- The Washington Times - Sunday, February 22, 2004

Administration officials at the University of the District of Columbia are asking campus police officers to sign a confidentiality agreement to bar them from divulging “sensitive information” about the city’s land-grant university.

Campus officers will face no penalties for refusing to sign the confidentiality agreement, said UDC communications director Michael Andrews.

“It’s an accountability measure,” Mr. Andrews said. “It is one of those things where you don’t want everything that goes on in a security environment to be open for public discussion. … It’s a common-sense thing.”

Mr. Andrews said the agreement should not prevent campus police officers from cooperating with other police agencies.

Officials in local police agencies said a confidentiality agreement for officers in public police forces is an unusual measure.

“I’ve been on three forces during my 30-year career, and I’ve never been asked to sign something like that,” said Lou Cannon, president of the D.C. Fraternal Order of Police (FOP). “I certainly hope they are not trying to impede the public’s right to know.”

Thirteen of UDC’s 25 sworn police officers have not signed the confidentiality agreement since it was first presented to them Jan. 12, according to the university’s administration. The Washington Times has obtained a copy of the agreement, which was crafted by Robert T. Robinson, vice president of public safety.

“In general, all records related to University business or University personnel, whether received, disseminated, generated, or maintained by the Department of Public Safety and Emergency Management will be considered confidential by nature,” the agreement document states.

“Records are inclusive of (but not limited to) the following: incident reports, inter-departmental memorandums, personnel rosters (of any nature), and the like,” the agreement states. “Department members are expected to safeguard confidential or sensitive information and refrain from unnecessary or illegal dissemination of same.”

One campus officer who signed the agreement and one who did not both told The Times they believe the agreement is a response to a July article in The Times that cited a campus police theft report about files taken from a UDC finance department office.

The Times reported that the records related to the $263,000 renovation of UDC President William L. Pollard’s university residence, which had fallen into disrepair. The records, which were later found to be backed up on computer, had been taken amid media inquiries about the expense of the home-improvement project.

The D.C. inspector general is expected next month to release a report on an investigation into a link between the theft of the records and the home renovation.

Mr. Andrews said the confidentiality agreement was not prepared in response to any specific situation or incident, adding that the two officers are “entitled to their opinions.”

“It made me a little angry,” said the officer who refused to sign the agreement. “They are trying to shut somebody up, stop someone from exercising their First Amendment rights.”
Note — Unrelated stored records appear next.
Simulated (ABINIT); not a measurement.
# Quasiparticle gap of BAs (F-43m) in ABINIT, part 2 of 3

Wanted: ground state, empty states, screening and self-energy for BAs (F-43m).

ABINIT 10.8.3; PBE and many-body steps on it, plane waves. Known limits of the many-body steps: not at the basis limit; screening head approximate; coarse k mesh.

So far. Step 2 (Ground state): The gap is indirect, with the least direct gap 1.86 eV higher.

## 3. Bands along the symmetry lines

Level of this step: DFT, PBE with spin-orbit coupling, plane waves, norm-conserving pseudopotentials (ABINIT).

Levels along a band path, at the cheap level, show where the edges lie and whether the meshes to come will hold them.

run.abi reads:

The officer who signed the document said he didn’t understand the reason for it. “I don’t know anything too much about what is going on around here anyway,” he said.

Some security departments at private universities, such as Georgetown University, require campus officers to sign confidentiality agreements. But those at public universities, such as the University of Maryland, do not. UDC is the District’s only public institution of higher learning.

Maj. Cathy Atwell, spokeswoman for University of Maryland police force at College Park, said confidentiality agreements are not the norm for any type of public police agency.

The Metropolitan Police Department does not ask its officers to sign confidentiality agreements. “Most major departments have sets of general orders that cover what we can say and can’t say,” said police spokesman Officer Kenneth Bryson.

Several UDC officers and Mr. Cannon, whose union represents some campus officers, said many on the force are disgruntled and the confidentiality agreement has likely fueled dissatisfaction with Mr. Robinson.

“A lot of people don’t like his heavy management style,” said one UDC officer.

Since taking charge of UDC in July 2002, Mr. Pollard and his executive team, including Mr. Robinson, have weathered criticism from students, faculty and the D.C. Council over the proliferation of high-paying jobs.